Resilience is one of the latest buzzwords that various self-improvement gurus and life coaches praise as the solution for all your life problems or at least most of them. Taking a quick look at the state of the modern world can give us plenty of reasons to believe resilience is more than desirable – it is necessary. In an environment that is as competitive and dynamic as our own is, resilience is the only thing that separates those who fail from those who stay afloat and push forward.

So, what is resilience? The definition you might find in a dictionary is the capacity to recover quickly from difficulties; toughness. While this about sums it up, the resilience that we need is so much more. Being resilient doesn’t mean surviving a disaster and going back to the status quo. Resilience is surviving and thriving in spite of all odds. If you think about it, resilience is the real-life version of a superhero’s ability.

Resilience can be useful to just about anyone. If you want yourself pushing towards your goals but still being stuck or being simply unable to move anywhere in life, you probably need to “toughen up” a bit. So, how can we develop this almost superhuman ability in ourselves and rise above the challenges of daily existence? Read on to find out.

Where to start?

Most developmental psychologists agree that resilience is easiest to develop early in childhood by forming trustworthy bonds with our caretakers. Knowing that everything will be okay no matter what happens seems to be one of the key attitudes that helps children become more resilient.

However, even if you didn’t develop this mindset in the early stages of your life, all is not lost, as some new studies suggest that resilience can be built in as little as three months. The first thing that you will need, of course, is a positive attitude and the belief that you can get stronger. If you don’t think you can do it, don’t even bother trying.

Resilience training begins by taking a long, hard look at yourself and trying to determine what your weaknesses are. You need to ask yourself why you lack the energy and the strength to achieve your goals.


We have already stated that resilience is surviving and thriving in spite of all odds. While this sounds awesome, it is not something that magically happens because you want it to be so. Being resilient means being aware of your strengths and weakness, knowing when to push forward, and when to fall back.

Self-awareness is something most people take for granted and think that by simply being alive they are, of course, aware of themselves. This is true to some extent, but it’s not the type of self-awareness we are talking about here. Knowing exactly how you feel, what your beliefs, strengths, and weaknesses are is all part of self-awareness, but there is more.

Being aware of oneself includes understanding the aforementioned characteristics. This means knowing not only how, but also why we react to the world around us the way we do. With this knowledge under your belt, you can begin developing resilience.

Balance and control

Being resilient is not just about pushing until you collapse and then getting back up to do the same. The thin line between resilience and self-destructive madness is being aware and staying balanced. Pay attention to your energy levels throughout the day, notice what drains you and what motivates you and organize your day as much as you can, so that it fits your needs as a person.

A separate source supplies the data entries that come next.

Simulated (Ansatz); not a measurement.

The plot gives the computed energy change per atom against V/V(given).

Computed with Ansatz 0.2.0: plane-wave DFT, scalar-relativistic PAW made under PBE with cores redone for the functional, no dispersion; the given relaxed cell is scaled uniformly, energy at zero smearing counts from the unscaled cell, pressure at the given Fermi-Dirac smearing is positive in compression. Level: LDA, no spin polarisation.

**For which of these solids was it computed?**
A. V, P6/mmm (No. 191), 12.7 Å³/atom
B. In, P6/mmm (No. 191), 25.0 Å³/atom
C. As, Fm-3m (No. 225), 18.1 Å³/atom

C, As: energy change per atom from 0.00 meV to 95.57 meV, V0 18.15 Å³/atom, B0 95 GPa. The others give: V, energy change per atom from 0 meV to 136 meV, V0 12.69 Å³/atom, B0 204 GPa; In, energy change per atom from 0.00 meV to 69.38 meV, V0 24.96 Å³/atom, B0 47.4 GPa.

Resilience is in a direct relationship with our sense of control. People who have no sense of control over their lives, and who have no idea where they are going are likely to be far less resilient than others.

You can start small. For example, you can start a new diet which fits your body’s energy requirements better. Controlling small everyday facets of our lives can give us a good sense of where we are really heading to instead of just thinking that we are naturally on an ideal path to our success.

To sum up, resilience is not just about leaving your comfort zone. It is knowing how far, how much, and when it can stretch. Disciplining ourselves and trying to know ourselves better can go a long way in helping us stay strong when push comes to shove.